Must an atomic write always 'happen' at all?

Richard Hodges

unread,

Sep 9, 2016, 6:27:19 AM9/9/16

to std-dis...@isocpp.org

For reference, I refer you to this interesting (at least to me) discussion in the comments of a stack overflow answer:

http://stackoverflow.com/a/39394173/2015579

Here is the question at hand:

I conject that in this following program, I have a right to expect to see different numbers emerge on stdout. My counterpart asserts that this is merely a quality of implementation detail, and that the expressions:

++num;

—num;

could be legally optimised away by the compiler.
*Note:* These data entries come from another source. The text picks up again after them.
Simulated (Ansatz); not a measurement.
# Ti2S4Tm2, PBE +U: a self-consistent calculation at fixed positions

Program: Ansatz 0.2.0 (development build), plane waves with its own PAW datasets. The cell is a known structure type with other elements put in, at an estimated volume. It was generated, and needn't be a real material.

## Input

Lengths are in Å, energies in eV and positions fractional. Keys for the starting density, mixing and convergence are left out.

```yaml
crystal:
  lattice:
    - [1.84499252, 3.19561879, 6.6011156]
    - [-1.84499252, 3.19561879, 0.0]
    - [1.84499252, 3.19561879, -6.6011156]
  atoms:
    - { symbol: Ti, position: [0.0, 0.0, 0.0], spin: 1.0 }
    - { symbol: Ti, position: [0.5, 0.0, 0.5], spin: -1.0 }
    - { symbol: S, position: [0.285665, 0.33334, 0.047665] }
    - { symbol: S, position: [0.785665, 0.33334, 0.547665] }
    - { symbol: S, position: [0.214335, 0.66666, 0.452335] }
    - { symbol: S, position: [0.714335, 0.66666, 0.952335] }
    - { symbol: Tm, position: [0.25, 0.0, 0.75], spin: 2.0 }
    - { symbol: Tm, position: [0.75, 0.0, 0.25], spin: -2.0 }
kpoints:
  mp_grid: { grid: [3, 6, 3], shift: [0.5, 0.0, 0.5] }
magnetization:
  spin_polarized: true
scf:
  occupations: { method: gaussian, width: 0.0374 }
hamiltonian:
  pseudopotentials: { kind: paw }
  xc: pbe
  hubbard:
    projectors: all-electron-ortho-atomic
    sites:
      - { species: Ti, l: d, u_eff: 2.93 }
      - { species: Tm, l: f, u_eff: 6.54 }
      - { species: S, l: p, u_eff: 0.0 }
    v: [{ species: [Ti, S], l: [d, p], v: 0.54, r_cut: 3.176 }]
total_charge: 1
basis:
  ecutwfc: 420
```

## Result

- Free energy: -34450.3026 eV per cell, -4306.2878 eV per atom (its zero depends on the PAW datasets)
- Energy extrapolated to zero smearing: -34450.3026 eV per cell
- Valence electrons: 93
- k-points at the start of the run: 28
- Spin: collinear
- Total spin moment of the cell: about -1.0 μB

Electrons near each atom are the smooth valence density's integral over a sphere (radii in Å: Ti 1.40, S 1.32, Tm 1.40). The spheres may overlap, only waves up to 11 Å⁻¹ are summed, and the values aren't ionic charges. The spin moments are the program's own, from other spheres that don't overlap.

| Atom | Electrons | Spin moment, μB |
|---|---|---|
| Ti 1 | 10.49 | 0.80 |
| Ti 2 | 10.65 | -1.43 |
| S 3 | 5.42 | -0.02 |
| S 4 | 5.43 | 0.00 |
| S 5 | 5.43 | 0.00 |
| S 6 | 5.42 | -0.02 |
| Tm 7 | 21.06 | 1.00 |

Can anyone shed any light on:-

a. what the standard actually says

b. what it really means

c. what it was supposed to say

on the subject?

Thanks in advance

code:

#include <thread>
#include <atomic>

int main()
{
    for (int iter = 0 ; iter < 20 ; ++iter)
    {
        std::atomic<int> num = { 0 };
        std::thread t1([&] {
            for (int i = 0 ; i < 10000000 ; ++i)
            {
                ++num;
                --num;
            }
        });
        std::thread t2([&] {
            for (int i = 0 ; i < 10000000 ; ++i)
            {
                num = 100;
            }
        });

        t2.join();
        t1.join();
        std::cout << num << std::endl;
    }
}

sample output:

Anthony Williams

unread,

Sep 9, 2016, 7:19:01 AM9/9/16

to std-dis...@isocpp.org

On 09/09/16 11:27, Richard Hodges wrote:
> For reference, I refer you to this interesting (at least to me)
> discussion in the comments of a stack overflow answer:
>
> http://stackoverflow.com/a/39394173/2015579
>
> Here is the question at hand:
>
> I conject that in this following program, I have a right to expect to
> see different numbers emerge on stdout. My counterpart asserts that this
> is merely a quality of implementation detail, and that the expressions:
>
> ++num;
> —num;
>
> could be legally optimised away by the compiler.
>
> Can anyone shed any light on:-
>
> a. what the standard actually says
> b. what it really means
> c. what it was supposed to say
>
> on the subject?

Everything in the C++ standard is worded in terms of behaviour of the
abstract machine. The compiler is allowed to generate any code that
matches a possible behaviour of the abstract machine for the provided
source code (the as-if rule).

The only *required* observable behaviour is the I/O and accesses to
volatile variables of the abstract machine.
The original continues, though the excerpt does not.